Philippines: Rate hikes likely to continue

MANILA, Philippines — The research units of Fitch and Moody’s Groups sees the Bangko Sentral ng Pilipinas (BSP) delivering more rate hikes until December to tame inflation and stabilize the peso.

In a report, Fitch Solutions Country Risk & Industry Research said the BSP is expected to hike in tandem with the US Federal Reserve to safeguard external stability

“Over the coming months, we expect that the elevated inflationary backdrop and a continued hawkish US Fed will prompt the BSP to tighten its monetary policy setting further,” Fitch Solutions said.

With the US Fed likely to hike interest rates by a further 75 basis points after another jumbo 75-basis-point increase on Sept. 21, Fitch Solutions now expects the BSP to raise the benchmark interest rate to five percent instead of 4.50 percent by end-2022.

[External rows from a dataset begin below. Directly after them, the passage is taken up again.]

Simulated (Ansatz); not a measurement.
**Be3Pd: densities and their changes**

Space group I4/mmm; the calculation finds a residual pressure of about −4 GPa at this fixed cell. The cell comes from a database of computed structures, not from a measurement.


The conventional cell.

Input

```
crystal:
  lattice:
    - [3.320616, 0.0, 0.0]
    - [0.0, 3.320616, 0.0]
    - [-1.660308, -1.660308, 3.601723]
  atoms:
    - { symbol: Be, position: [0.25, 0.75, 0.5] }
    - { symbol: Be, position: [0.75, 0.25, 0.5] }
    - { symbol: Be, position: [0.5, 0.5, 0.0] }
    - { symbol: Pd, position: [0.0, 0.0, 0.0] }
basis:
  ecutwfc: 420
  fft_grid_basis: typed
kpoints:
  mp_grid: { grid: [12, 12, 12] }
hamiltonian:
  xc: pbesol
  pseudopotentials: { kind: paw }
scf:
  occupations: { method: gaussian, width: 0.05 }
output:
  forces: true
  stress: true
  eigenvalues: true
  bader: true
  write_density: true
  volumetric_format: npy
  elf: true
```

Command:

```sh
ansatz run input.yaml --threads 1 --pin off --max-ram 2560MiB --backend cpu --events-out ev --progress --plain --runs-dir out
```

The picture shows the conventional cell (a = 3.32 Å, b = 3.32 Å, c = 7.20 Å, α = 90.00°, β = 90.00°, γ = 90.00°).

The BSP has so far raised interest rates by 225 basis points,  bringing the overnight reverse repurchase rate to 4.25 percent from an all-time low of two percent.

It sees inflation remaining elevated in the Philippines over the coming months, and average 5.6 percent as it breached the BSP target of two to four percent, averaging 4.9 percent between January and August.

“We expect the central bank to tighten monetary policy further to anchor inflation expectations,” it said.

Furthermore, it said the peso has also come under significant pressure as a result of tightening credit conditions globally.

“So far, the BSP has continued to lag behind the Fed’s tightening cycle, causing the peso to weaken substantially against the dollar,” Fitch Solutions said.

If the BSP chooses to stand pat in subsequent meetings as the US Fed continues to hike, Fitch Solutions warned that real interest rate differentials could widen in favor of the US and trigger capital outflows, exacerbating downside volatility for the peso.

The peso has depreciated by more than 14 percent to hit an all-time low of 58.50 to $1 last Friday from the end-2021 level of 50.999 to $1.

Fitch Solutions said the country’s strong economic recovery would provide more room for the BSP to normalize its monetary policy.